A recent stop for a license renewal got us a bit ticked off when we noticed graffiti splattered on the back side of the old carriage factory.
It was one of those events we thought best tucked away for a rainy day, or a cold snap as is the case this week.
It’s a shared distaste most folks have in common, making it a topic as safe to write about as the perils of littering. No one possibly could disagree.
Hundreds of thousands have been spent preserving that piece of industrial architecture. Once industry moved on after carriage wheels were out of vogue, the building had many uses, but it is this last 20 years that peaks our interest most.
First the Epoch family and now the Lloyd family have invested greatly to keep a building nice and offer tenants an opportunity to house their own small business. It’s a vivid evolution of sorts.
Admittedly, we were a bit cross at seeing the rear wall with goofy graffiti marring its stone work. It flies in the face of a lot of things we hold dear, including respecting other people’s property.
Surely if the jokers who did this work did the same on a family member’s wall, there would be big trouble, but therein lies the conflict between public space, a perceived public building and private ownership.
Our disgust has mellowed since that late November afternoon.
Oddly, it was a piece of the Berlin Wall we saw while in Washington that got us thinking a little differently. Actual sections of the wall were set up on display, as they stood before the wall came down in and around 1990. Farmers would easily recognize them as pre-cast slabs, similar to those used as partitions in many barns here.
The free side of the wall where citizens could come and go much as we do here was littered with graffiti as an artistic expression against the tyranny people faced on the East German side.

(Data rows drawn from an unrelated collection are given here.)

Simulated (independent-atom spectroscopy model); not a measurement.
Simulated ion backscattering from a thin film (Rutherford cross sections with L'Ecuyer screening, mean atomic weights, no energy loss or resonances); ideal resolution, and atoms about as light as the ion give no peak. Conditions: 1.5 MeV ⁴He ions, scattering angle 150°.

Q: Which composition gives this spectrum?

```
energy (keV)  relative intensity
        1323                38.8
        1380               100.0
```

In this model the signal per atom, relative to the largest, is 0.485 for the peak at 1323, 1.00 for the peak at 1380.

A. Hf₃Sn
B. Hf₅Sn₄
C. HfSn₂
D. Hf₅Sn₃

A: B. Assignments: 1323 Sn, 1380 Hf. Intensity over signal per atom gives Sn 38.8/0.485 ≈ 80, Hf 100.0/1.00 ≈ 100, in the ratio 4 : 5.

While the art did little for us, the point was driven home about freedom when the opposite side of the wall was viewed. There, on a canvas of concrete that would have stretched for miles in Germany, was nothing. It was just a dull grey façade, overshadowed by a watchtower which would have overseen several hundred metres of the wall. Any attempt at expression, whether artistic or intellectual, would have been rejected with force.
The distance between the two sides of pre-cast concrete section was no more than eight inches on the top part of the wall. It struck us how ironic it was that such a slight distance stopped the oppressed from seeking freedom and conversely, a measurement as small as an average shoe size, kept the free from being oppressed.